Small house extensions make a great alternative if you lack the space or budget to add a large extension to your home. A modest, but well-designed addition can be transformative, changing the aspect of a room, bringing in valuable extra daylight, linking existing spaces or improving circulation and flow. Whether you're adding a porch or a modest loft extension, a small single storey extension or a side return extension, you can add both value and space to your home if you get it right. These small extension ideas will get you started.
Find much more advice on extending a house in our ultimate guide.
How much do small house extensions cost?
You can expect to pay from £900 to £3,000 per m² depending on location, specification and scale. For a good idea of the cost of your small extension, check out our extension cost calculator.
It's worth noting that smaller single storey extensions tend to be proportionally more expensive than double storey extensions because of fixed costs such as planning and design, building regulations fees and the fact that there are no economies of scale. This said, they are a worthy investment if their addition will transform the feel of your space.
Whether you want to maximise loft space with a loft conversion or add more living space downstairs with a basement conversion, we've got all the advice you need. Or perhaps you want to up the square feet at the front of your house by adding a porch or bring more light into your home and connect to the garden by building an orangery, the options are abundant.
1. Create space by adding a porch
2. Add a box dormer to create more full-height space
If you've inherited a loft conversion from a former owner and are dissatisfied with the amount of full-height space, a box dormer is an easy solution that promises to transform the feel of your loft. It can be especially useful in providing the headroom needed to add stairs into a loft (1.9m minimum at centre) or for a loft bathroom.
3. Add a living room extension
Extensions that add only a metre or two in width can’t usefully form a living room in their own right, so it is often best to use the space to extend an existing room, linking old and new with as wide an opening as possible. The exception is if the space is used as a cloakroom or utility room.
4. Connect your home to your extension with a covered walkway
A covered walkway linking a house to an outbuilding, such as a garage conversion, can be very successful. A glazed walkway can be a great solution to planning restrictions – for example, a listed building, where a solid link would be inappropriate.
5. Transform a dark basement with a lightwell
Adding a small glazed extension to the back of a basement conversion will flood the space with light, helping it appear larger and lighter. The extension needs only to be modest in scale and works well if it opens onto a sunken courtyard, with stairs up to the garden.
6. Add a bay window extension
A projecting bay window extension can enlarge a room and does not necessarily require foundations – it can be cantilevered on brackets from the existing structure. Windows on three sides also bring in extra light, enhancing the spacious feel of a room.

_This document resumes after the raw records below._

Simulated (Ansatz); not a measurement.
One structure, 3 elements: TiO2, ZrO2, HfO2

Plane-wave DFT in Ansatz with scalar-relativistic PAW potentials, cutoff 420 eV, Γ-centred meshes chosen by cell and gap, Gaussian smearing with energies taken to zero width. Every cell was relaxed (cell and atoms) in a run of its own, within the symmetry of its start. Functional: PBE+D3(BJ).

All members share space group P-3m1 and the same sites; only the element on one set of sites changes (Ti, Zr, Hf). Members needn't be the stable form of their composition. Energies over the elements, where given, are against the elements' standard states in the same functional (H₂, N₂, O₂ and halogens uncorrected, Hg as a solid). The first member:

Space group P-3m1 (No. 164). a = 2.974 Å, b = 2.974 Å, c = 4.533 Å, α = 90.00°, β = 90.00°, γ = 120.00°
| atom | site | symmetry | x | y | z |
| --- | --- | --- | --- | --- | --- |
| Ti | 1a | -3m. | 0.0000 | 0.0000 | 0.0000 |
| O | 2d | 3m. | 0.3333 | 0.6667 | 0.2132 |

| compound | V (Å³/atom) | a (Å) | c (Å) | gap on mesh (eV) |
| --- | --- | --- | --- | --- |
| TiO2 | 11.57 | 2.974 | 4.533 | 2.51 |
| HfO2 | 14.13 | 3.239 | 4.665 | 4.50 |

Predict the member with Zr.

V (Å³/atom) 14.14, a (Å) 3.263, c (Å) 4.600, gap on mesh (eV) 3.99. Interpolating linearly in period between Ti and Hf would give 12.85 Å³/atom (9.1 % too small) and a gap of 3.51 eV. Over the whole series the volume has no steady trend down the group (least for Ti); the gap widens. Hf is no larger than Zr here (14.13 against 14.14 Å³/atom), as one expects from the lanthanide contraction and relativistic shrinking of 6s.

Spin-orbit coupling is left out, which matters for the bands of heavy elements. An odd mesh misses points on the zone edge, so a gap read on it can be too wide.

7. Fill in with a side return extension
Many terraced and semi-detached homes have a small outdoor area behind and at the side, called the side return. Filling the space with a single-storey extension is a great way to increase the size of a kitchen, making it better suited to become an open plan kitchen living and dining room.
8. Add a conservatory
An addition that can be built (subject to size and design) without planning permission or building regulations consent, building a conservatory is a great way to create an additional living room. To use it all year round, you will need to invest in heating and conservatory blinds.
9. Build an orangery
Adding an orangery is the perfect balance between building an extension and conservatory. With areas of solid walls and solid roof with a glazed roof lantern, it is better insulated than a conservatory and is easier to control the temperature. See our guide for lots more information.
10. Add an oak frame extension
There are many modular extension systems that offer a design-and-build solution for a new room. An oak frame extension is a more traditional option – a single room with a pitched roof featuring a vaulted ceiling with exposed trusses.
11. Build a small glazed extension
Whether you're planning to build a single storey extension into a side return or across the back of your house, adding in a large expanse of glazing into your design will ensure your newly expanded room is flooded with light all year round.
Suited to both contemporary and period homes, glass extensions are governed by building regulations, although you may not need planning permission. Find out all you need to know in our guide to adding a glass extension.
12. Add a small house extension at the rear
Adding a single storey extension at the rear of your property can totally transform your home. It might be that it allows you to have a larger kitchen diner or living space.
Or, let's say you have a kitchen running across the back of your house and you extend 2m out into the garden; you then build a partition wall at the back end of the original kitchen to create a room in (effectively) the middle of the house that's 1m to 2m deep. In that small, dark space, you can put utilities, whether a utility room or cloakroom, while your kitchen sits within the garden end of the original room plus the new extended space. You sensibly put rooflights into the roof of the small extension to make your new kitchen lighter and brighter than the new room, plus of course with the new utility space behind it, you've freed it up of all the laundry space and extra storage space you might have needed before.